Confluence connector gives error for movie files #1648

Closed tomska-pfsw closed 3 months ago

tomska-pfsw commented 3 months ago

I'm trying out Danswer and the Confluence (cloud) connector. It seems to connect fine, but the workspaces we want to index contain some pages that have uploaded movie (AVI/MP4) files. The connector then gets an error message and stops. See errors below. It would be a lot better if it just skipped unknown files like that.

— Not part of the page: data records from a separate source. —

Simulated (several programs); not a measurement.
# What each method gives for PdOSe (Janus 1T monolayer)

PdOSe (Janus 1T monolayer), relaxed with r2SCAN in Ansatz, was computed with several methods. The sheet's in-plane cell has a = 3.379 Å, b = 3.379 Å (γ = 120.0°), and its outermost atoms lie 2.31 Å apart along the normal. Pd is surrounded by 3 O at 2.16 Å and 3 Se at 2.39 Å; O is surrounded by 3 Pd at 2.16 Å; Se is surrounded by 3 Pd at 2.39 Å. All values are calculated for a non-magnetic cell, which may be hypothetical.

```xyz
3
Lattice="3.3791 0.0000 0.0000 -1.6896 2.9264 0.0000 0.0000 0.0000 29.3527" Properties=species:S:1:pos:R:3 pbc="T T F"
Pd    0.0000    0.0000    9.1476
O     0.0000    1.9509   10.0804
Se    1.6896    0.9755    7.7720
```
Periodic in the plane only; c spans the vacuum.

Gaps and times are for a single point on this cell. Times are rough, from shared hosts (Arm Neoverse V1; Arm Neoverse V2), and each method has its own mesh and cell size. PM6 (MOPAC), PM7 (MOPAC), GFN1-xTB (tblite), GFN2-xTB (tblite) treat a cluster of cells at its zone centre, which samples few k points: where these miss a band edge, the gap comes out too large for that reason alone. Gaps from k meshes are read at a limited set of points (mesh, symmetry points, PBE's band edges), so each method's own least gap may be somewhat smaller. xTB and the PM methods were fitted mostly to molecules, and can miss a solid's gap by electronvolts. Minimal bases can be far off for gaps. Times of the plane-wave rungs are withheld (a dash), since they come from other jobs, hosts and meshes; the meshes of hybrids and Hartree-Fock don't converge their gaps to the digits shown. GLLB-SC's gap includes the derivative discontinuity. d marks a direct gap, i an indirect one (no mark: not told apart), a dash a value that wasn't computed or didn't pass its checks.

  File "/app/danswer/background/indexing/run_indexing.py", line 177, in _run_indexing
    for doc_batch in doc_batch_generator:
  File "/app/danswer/connectors/confluence/connector.py", line 478, in poll_source
    doc_batch, num_pages = self._get_doc_batch(
                           ^^^^^^^^^^^^^^^^^^^^
  File "/app/danswer/connectors/confluence/connector.py", line 429, in _get_doc_batch
    attachment_text = self._fetch_attachments(
                      ^^^^^^^^^^^^^^^^^^^^^^^^
  File "/app/danswer/connectors/confluence/connector.py", line 375, in _fetch_attachments
    raise e
  File "/app/danswer/connectors/confluence/connector.py", line 368, in _fetch_attachments
    extract = extract_file_text(
              ^^^^^^^^^^^^^^^^^^
  File "/app/danswer/file_processing/extract_file_text.py", line 268, in extract_file_text
    raise RuntimeError(f"Unprocessable file type: {file_name}")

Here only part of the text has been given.